RSA Archer lends itself particularly well to an “agile” development approach. A lot of the implementation work we do in Archer is configuring, instead of coding from scratch. We can work quickly, present it to a customer for immediate feedback, and then make changes and keep moving forward on a project.
But an agile approach doesn’t always meet the standards of auditors or internal project PMO’s. They’re used to a traditional waterfall approach to project management, where each stage in a project is distinct, and each stage ends before the next begins.
What we’ve developed is a hybrid approach that brings the best from both worlds. We have five steps – or gates – in the process that serve as milestones and sign-off points, keeping project accountability intact. Between those gates in the design/build stage, we use an agile method to guide our development.
Once a Statement of Work is signed, we work with our client to develop a Business Requirements Document (BRD). This document clearly details the business challenges and company needs that the project will address. The BRD gets reviewed with the entire project team, and signed off on by the project sponsor. It’s important to keep the BRD focused on business. It’s not about defining an end-state solution, nor is it the place to capture design details for documentation.

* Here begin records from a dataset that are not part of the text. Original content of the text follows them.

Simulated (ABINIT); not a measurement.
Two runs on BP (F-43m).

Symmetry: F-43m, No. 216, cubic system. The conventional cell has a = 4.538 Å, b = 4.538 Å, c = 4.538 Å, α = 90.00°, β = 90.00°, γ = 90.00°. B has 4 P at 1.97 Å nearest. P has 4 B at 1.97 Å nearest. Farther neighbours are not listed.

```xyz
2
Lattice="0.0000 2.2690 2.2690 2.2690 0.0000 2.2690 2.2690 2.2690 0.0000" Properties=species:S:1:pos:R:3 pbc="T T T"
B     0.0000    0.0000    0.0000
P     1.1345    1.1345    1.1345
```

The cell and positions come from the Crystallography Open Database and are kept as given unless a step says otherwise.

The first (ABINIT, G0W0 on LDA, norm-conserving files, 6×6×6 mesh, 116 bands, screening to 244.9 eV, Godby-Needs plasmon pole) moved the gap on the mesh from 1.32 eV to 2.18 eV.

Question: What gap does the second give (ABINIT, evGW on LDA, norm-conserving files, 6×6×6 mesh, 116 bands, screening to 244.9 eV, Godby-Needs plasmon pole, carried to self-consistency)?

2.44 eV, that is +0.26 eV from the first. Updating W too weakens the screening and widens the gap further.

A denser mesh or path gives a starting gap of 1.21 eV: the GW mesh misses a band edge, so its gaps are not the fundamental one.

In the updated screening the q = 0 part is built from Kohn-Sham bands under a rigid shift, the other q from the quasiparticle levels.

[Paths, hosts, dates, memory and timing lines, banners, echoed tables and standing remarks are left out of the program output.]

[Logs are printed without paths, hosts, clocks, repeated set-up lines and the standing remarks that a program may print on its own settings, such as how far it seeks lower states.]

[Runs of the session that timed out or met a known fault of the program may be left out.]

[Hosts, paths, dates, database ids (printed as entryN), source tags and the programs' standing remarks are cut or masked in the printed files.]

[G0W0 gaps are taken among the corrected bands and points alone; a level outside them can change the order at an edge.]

The agile approach really comes into play during the design/build stage. We constantly develop and refine, and get continuous feedback from the customer to make sure we’re matching their expectations. These refinements and feedback reviews are known as iterations and can occur as frequently as weekly. Typically we would have a set number of iterations scheduled to meet project timelines; however, these are frequently adjusted as required.
When it comes to change requests, only business requirement changes or significant design changes need to go through a formal process. In other words, changes that affect the timeline, scope, or cost of the overall project. Any other change gets documented and logged, allowing development to keep moving ahead while ensuring we’re aligned to the original business goals.
During this stage all technical design gets documented in the Solution Design Document. This document maps back to the BRD and illustrates how each of the business requirements were met. It’s not a technical or user training guide, nor is it a test document — but it can form the basis of one.
Next is the User Acceptance Sign-Off, indicating that the production candidate is ready for implementation. That’s followed by the final gate, Project Closure. This last gate is often skipped, but it’s important for many enterprises at the end of the project to make sure that the charter, requirements document, and all appropriate signoffs have been received, along with a final check that all the requirements have been met along the way. It’s also a chance to gather “lessons learned”, document any known issues, identify elements that are out of the scope of the original BRD, and suggest future steps and projects.
In summary: The hybrid agile-waterfall approach really is the best of both worlds. It makes auditors and PMOs happy because they can see the gating process that they’re used to. It also allows our production services team to do a lot of build in a short period of time, keep the work very closely aligned to what the customer wants, and keep the project moving forward on time and on budget.